They say what happens in Vegas stays in Vegas. Three things make this possible; intimacy, scale and turnover. There is zero intimacy, creating an environment of anonymity and zero accountability to your fellow man. The scale is staggering and the landscape sprawling. You could let a dozen tour busses of rodeo clowns loose and never see one while you were there. And the town is turning over its population in a matter of hours.
Newton’s third law states for every action there is an equal and opposite reaction. Metaphysicians say life is a zero net sum game. For every high there is a low. I would argue that Ojai is the natural balancing point to Las Vegas. The irony here is that Vegas is a hipster’s paradise and through the magic of Conde Naste and other skewed stories extolling the virtues of an organic paradise full of trails and shopping and the easy life hipsters have found Ojai.

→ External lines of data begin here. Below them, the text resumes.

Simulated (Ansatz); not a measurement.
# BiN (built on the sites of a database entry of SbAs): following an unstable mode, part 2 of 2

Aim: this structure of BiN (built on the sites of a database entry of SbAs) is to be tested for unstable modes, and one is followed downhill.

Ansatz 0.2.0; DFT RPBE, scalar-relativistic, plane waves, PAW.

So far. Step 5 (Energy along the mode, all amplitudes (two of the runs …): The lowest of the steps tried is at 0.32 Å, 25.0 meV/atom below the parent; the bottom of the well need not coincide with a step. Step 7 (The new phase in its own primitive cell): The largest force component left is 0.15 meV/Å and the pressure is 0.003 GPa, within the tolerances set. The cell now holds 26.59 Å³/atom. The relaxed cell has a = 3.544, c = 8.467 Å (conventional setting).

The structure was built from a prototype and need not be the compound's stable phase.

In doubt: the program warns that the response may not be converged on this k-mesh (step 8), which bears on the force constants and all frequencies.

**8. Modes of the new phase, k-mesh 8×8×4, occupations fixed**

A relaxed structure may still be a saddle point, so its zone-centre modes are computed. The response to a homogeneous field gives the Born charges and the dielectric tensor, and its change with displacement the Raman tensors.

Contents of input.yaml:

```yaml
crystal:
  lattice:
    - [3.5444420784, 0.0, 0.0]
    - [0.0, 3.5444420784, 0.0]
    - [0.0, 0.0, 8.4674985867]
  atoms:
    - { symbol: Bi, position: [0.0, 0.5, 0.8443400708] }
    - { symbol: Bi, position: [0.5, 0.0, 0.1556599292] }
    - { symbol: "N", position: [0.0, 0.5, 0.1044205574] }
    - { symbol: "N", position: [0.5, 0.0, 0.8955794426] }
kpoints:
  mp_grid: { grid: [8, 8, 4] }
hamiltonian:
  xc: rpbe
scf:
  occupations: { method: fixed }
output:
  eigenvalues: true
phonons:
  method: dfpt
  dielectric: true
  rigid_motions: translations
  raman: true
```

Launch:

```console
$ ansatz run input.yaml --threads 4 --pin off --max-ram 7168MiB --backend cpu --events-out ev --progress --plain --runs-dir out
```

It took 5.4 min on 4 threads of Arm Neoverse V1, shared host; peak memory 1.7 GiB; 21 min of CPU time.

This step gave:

Ojai at its best is egalitarian which simply put means it is accessible and for everyone. The article certainly speaks to the charm and tone of the valley, but it is skewed toward the hipster demographic. In particular picking the Farmer and the Cook as the place to eat I find a little unrepresentative of my experience. I have nothing against them. They enjoy a great reputation and put out a premium product, but I have lived here most of my 47 years and have never set foot in the place.
Ojai is full of doctors and lawyers and Indian chiefs. Tradesmen who coach football and little league. Civic minded harridans who pour time and money into the tennis tournament and the bowl. Civil servants and commuters that file in and out of the valley who watch their kids play soccer and lead scout troops. And none of them own a yoga mat or eat at the Farmer and the Cook.
I see more and more people moving here touched by articles like this who arrive and don’t have the first clue how Ojai works. What a real community is made of and built on. It is built on diversity. Interconnection. Healthy, creative friction. And contributing. Very few things in this life are all good or bad and a good thing is bound to catch on.
We are fortunate to have so many travelers find Ojai and decide to call it home. If you have come to contribute, to participate, to revel in proximity to your fellow man then I say bravo. Bien hecho. Well done. And Ojai needs you more than ever, friend. If you can understand it is not about you, it is about us everything is going to work out just fine.
However, hipsters are fantasy seekers. They want to run away to Shangrila and leave the world behind. They scour magazines and the internet for tasty little gems like Ojai that are so very and descend on them like locust. Devouring the experience in an orgy of narcissism. More often than not it is a study in “no matter where you go, there you are”. They want to collect peak experiences to impress their friends over drinks and leave the responsibility to the suckers and the old people (read grown ups). It is the Napster generation that has made theft a credo and taking a lifestyle.
Here is a quick litmus test if there is any doubt or confusion. If you are discussing your carbon footprint while sipping on your free trade soy latte and nibbling your gluten free scone and letting your children run amok or scream unabated, you might be a hipster. The adage says think globally and act LOCALY. Patting yourself on the back and posting your place in heaven on instagram while your children ruin the rest of the patrons experience is acting localy. Imbuing your purchases with God’s good work while blithely stomping through your neighbors lives aint it.
Which returns us to our metrics of intimacy, scale, and turnover. Ojai is extremely intimate. Relationships are long and complicated. Paths cross and cross again in an endless web of connection and entanglement. People know each other’s business and far more often than not it is a source of entertainment and self protection. The scale is finite. Small. Like an oversized movie set or small studio lot. If you pee in the ocean nobody cares. If you pee in the tub you can change the color of the water. Get it? What you do matters and effects those around you. And lastly turnover. My parents have lived in the same house for forty years. The people I grew up with’s parents still live in the same houses. People have come here to raise families and die for a very very long time. It is a huge reason there is a very small inventory of houses on the market. That creates continuity and a collective memory.
So remember, as you are busy having it all, Ojai is watching. What happens in Ojai stays in Ojai. Forever. See you at the Farmer and the Cook.